All the wonderful sticky, spicy, deliciousness of a classic old-fashioned gingerbread cake… in a handy traybake form – easy to cut and perfect for sharing. Keep this Easy Gingerbread Traybake Cake traditional and leave it un-iced, or drizzle with a simple lemon icing and scatter with stem ginger for an easy peasy wow factor!
This blog post contains affiliate links, this means if you click on a link and go on to buy the product I recommend, I will get a small commission, but you will not be charged a penny more – thanks in advance!
Proper old-fashioned gingerbread cake
I am a big fan of proper old fashioned gingerbread cake – sticky and packed with plenty of ginger and other spices… and they don’t come much more traditional and old fashioned than Mary Ball Washington’s recipe from 1784. (Mary Ball Washington was George Washington’s mother, in case you didn’t know…)

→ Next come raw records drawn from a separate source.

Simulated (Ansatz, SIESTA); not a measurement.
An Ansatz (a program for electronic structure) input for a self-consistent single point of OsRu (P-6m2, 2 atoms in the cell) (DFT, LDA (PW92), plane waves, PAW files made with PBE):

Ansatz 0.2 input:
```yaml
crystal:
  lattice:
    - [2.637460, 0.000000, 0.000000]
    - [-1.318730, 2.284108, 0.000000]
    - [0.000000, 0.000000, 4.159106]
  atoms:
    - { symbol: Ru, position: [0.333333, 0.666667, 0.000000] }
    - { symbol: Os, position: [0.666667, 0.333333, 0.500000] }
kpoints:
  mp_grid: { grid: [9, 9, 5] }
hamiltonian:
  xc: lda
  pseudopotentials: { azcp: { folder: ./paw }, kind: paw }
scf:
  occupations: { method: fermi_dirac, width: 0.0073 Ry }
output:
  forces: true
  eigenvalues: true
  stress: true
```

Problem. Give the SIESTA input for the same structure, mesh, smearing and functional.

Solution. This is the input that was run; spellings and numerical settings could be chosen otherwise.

I first tasted Mary Ball Washington’s fabulous recipe – warm from the oven – at the American Museum in Bath over 25 years ago… It is one of those flavours that has stuck in my mind for all the years since then… (Tell me I am not the only one to keep such long food memories?!)
Well, I actually went back to the American Museum for my 40th birthday a little while ago. Sadly they were not serving the gingerbread that time, but, while I was browsing in the gift shop, I spotted they had a cookbook for sale, and lo and behold it had Mary Ball Washington’s gingerbread cake recipe in it – hoorah! Naturally I snapped it up so I could recreate the recipe at home…
Easy Gingerbread Traybake Cake
Well, me being me, I then spent some time playing around with the recipe… I wanted to recreate the wonderful traditional flavour and texture of Mary Ball Washington’s recipe, but I also wanted to simplify the recipe to make it as easy peasy as possible to make. (If you’ve been around here for any length of time, you know I am obsessed with simplifying recipes as much as possible!)
So my version of Mary Ball Washington’s gingerbread has fewer ingredients and fewer processes, but is still packed with fabulous traditional ginger cake flavour.
I have also tweaked the recipe to make it fit a traybake pan – to make it easy peasy to cut and perfect for sharing at parties, selling at bakesales etc. And I’ve translated the quantities into metric units for us Brits. (Though if you need US customary measurements, I’ve included those too!)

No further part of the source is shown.